Speaking at Guildhall, the UK prime minister vowed to strengthen relations with Washington, Brussels and Beijing, as he promised to put foreign policy at the service of his government’s main mission: economic growth.
With growth sluggish and business confidence fragile, Starmer attempted to reassure his City audience that he would be pragmatic and put boosting the economy ahead of ideology.
He said the previous Conservative government had been “veering from one extreme to another”, including on relations with Beijing, suggesting he would adopt a less hostile stance.
Starmer and chancellor Rachel Reeves are planning high-level meetings with the Chinese leadership, and the prime minister last month declined at the G20 summit in Rio de Janeiro to publicly condemn sentences handed down to 45 Hong Kong pro-democracy activists.
But some of Starmer’s warmest words were reserved for Trump and the US, in an acknowledgment that he needs a strong relationship with Washington for economic and strategic purposes.
Starmer said Trump had “graciously hosted me for dinner in Trump Tower” in September. “I told him that we will invest more deeply than ever in the transatlantic bond with our American friends,” he added.
“The idea that we must choose between our allies — that somehow we’re with either America or Europe — is plain wrong. I reject it utterly,” Starmer added. “[Clement] Attlee did not choose between allies, [Winston] Churchill did not. The national interest demands we work with both.”
Kemi Badenoch, Conservative party leader, has said Starmer should strike a trade deal with Trump, an approach that might complicate his efforts to improve trade with the EU. Navigating that challenge will be a defining task for him in 2025.
Of Britain’s relationship with the EU, Starmer said: “This is about looking forward, not back. There will be no return to freedom of movement, no return to the customs union and no return to the single market.
“Instead we will find practical agile ways to co-operate which serve the national interest.”
Starmer also used his speech to repeat his commitment to supporting Ukraine, but made it clear that he thought an end to the conflict with Russia would ultimately have to be negotiated.
“We must continue to back Ukraine and do what it takes to support their self-defence for as long as it takes,” he said. “To put Ukraine in the strongest possible position for negotiations so they can secure a just and lasting peace on their terms that guarantees their security, independence and the right to choose their own future.”

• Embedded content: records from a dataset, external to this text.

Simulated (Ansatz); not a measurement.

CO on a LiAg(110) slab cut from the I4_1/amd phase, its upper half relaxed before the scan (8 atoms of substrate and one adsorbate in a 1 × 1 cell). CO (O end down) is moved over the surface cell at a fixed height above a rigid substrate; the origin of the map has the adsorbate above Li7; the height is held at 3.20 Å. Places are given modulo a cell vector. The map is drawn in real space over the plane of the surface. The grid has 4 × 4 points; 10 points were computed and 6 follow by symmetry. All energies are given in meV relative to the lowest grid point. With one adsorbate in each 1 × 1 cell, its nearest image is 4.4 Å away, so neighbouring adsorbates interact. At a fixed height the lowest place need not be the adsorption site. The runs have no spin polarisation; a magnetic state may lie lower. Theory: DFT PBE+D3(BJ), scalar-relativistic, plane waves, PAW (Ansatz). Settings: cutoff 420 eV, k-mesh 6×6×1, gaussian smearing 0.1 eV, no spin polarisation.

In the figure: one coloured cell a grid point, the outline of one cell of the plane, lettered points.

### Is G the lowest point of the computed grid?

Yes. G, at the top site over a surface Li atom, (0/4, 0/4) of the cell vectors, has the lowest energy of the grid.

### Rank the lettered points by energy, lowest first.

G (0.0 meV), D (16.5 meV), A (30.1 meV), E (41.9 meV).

Starmer has been accused of spending too much time abroad in his first five months in power and on Thursday will attempt to reset his domestic agenda with a speech setting out a “plan for change”.
On Monday he insisted that Attlee’s government from 1945-51 had shown it was possible to combine a strong domestic programme with a tough foreign policy, describing that administration as “hard-headed, patriotic”.